Little people have been a comedy staple for years. Most humor in the area tends to stem from the disconnect between the psychological desire of bigger people to in some ways infantilize little people, and the reality of their being just like anyone else, only smaller. The theory goes, you show a little person who might involuntarily make the brain’s “cute” receptors fire, and then show them swearing, smoking cigars, or being embarrassingly libidinous, and you’ve struck comedy gold. Their association with circuses and carnivals is longstanding as well, though before circuses realized their comedic potential they were mostly relegated to “freak” status in the sideshow.

In Brazil, though, there’s a circus where not only have the little people made it to the main tent, but they own and run all three rings. The circus is Pindorama, and the owners are a real life set of seven dwarves, sons (and a daughter) of one of the most famous circus dwarves the country ever knew. He fathered a dozen children, and seven of them were tiny in stature as he was. When he died, they took it upon themselves to create the circus he always dreamed of running, which is the subject of the new Brazilian documentary Pindorama—The True Story of the Seven Dwarves, now showing at SILVERDOCS.
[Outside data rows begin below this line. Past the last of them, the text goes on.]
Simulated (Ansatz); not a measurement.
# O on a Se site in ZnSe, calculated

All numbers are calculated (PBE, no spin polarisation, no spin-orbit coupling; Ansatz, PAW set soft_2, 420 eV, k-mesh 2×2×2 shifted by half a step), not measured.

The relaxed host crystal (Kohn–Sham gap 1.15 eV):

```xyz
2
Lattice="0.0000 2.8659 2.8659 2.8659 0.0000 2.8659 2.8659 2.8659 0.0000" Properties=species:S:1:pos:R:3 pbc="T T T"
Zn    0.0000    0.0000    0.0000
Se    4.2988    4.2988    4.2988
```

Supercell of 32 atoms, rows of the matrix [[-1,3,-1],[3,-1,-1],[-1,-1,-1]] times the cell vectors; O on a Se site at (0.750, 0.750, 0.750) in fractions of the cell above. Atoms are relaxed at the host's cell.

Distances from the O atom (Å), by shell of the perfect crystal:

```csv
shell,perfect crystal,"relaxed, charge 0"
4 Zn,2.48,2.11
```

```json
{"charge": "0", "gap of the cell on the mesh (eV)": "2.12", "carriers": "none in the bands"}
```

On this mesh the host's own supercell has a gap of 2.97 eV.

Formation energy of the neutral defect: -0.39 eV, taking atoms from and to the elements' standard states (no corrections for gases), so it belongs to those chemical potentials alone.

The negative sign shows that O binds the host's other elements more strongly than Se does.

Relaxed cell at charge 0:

Pindorma, the circus, has been a very successful venture, popular throughout the northern Brazilian towns that it travels around. Judging from the audiences shown in the film, it’s no Ringling Bros., but it’s a well loved, smallish regional circus. They’ve got a hook, with dwarves as the focus of the show rather than side characters, and it’s a hook that works. Pindorama the film is not quite as successful.